Beijing’s Ministry of Commerce has promised to open the door for new wharves, shipbuilding, fishing facilities, and clean energy development in the Solomon Islands, according to a recently leaked document, hinting at the possibility that a contentious security deal could open the door for the militarization of the region.
The memorandum will see both parties work towards a “win-win” partnership and “deepen cooperation” in the blue economy and green technologies.
Both countries will try to encourage business investment in a range of fields such as industrial fishing, marine technology, tourism, renewable energy (wind power, tidal power), offshore oil drilling, as well as the building of ports, submarine cables, and shipbuilding.
The agreement comes as the Chinese Communist Party (CCP) continues ramping up infrastructure development in the Solomon Islands.
The emergence of the security pact has sparked a flurry of diplomatic activity from democratic allies, including visits from the Biden administration’s Indo-Pacific coordinator Kurt Campbell and, more recently, a meeting between Australian Foreign Minister Marise Payne and her Solomons counterpart, Jeremiah Manele, in Brisbane on May 6.
This comes as the CCP has been scrutinised for its adherence to the military-civil fusion doctrine, which allows the party to repurpose existing civilian technologies and developments for military use.
The issue came to prominence when it emerged that thousands of Chinese professors working in universities in Western countries were actually linked to the People’s Liberation Army and using the know-how and research they had gained to bolster the development of the CCP military arm.
Anne-Marie Brady, a China expert based at the University of Canterbury in New Zealand, has accused the regime in Beijing of “repeatedly” trying to gain access to militarily significant airfields and ports in the South Pacific.
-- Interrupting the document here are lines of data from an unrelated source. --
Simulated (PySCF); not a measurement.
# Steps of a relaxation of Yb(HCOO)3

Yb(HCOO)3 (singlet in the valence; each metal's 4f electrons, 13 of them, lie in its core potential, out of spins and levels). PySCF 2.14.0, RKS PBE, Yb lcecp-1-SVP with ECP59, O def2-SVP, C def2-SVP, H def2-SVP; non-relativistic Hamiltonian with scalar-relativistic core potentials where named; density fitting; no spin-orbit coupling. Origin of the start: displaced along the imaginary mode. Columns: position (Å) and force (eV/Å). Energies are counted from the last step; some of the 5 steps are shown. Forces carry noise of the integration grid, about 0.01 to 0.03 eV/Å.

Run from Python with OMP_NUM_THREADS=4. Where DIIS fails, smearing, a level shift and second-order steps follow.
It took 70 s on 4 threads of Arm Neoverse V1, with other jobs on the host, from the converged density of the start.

“China provides weapons, military vehicles and vessels, uniforms, training, and military buildings” to the armed forces of Fiji, Papua New Guinea, Tonga, Vanuatu, and now the Solomon Islands,” Brady wrote on Twitter.
“PLA Yuanwang space-tracking vessels deploy to the Pacific during missile and satellite launches, using [French Polynesia’s capital] Papeete and [Fiji’s capital] Suva as their base ports. China is using its Pacific embassies as sites for Beidou ground stations. Like GPS, it is military technology, crucial for missile targeting.”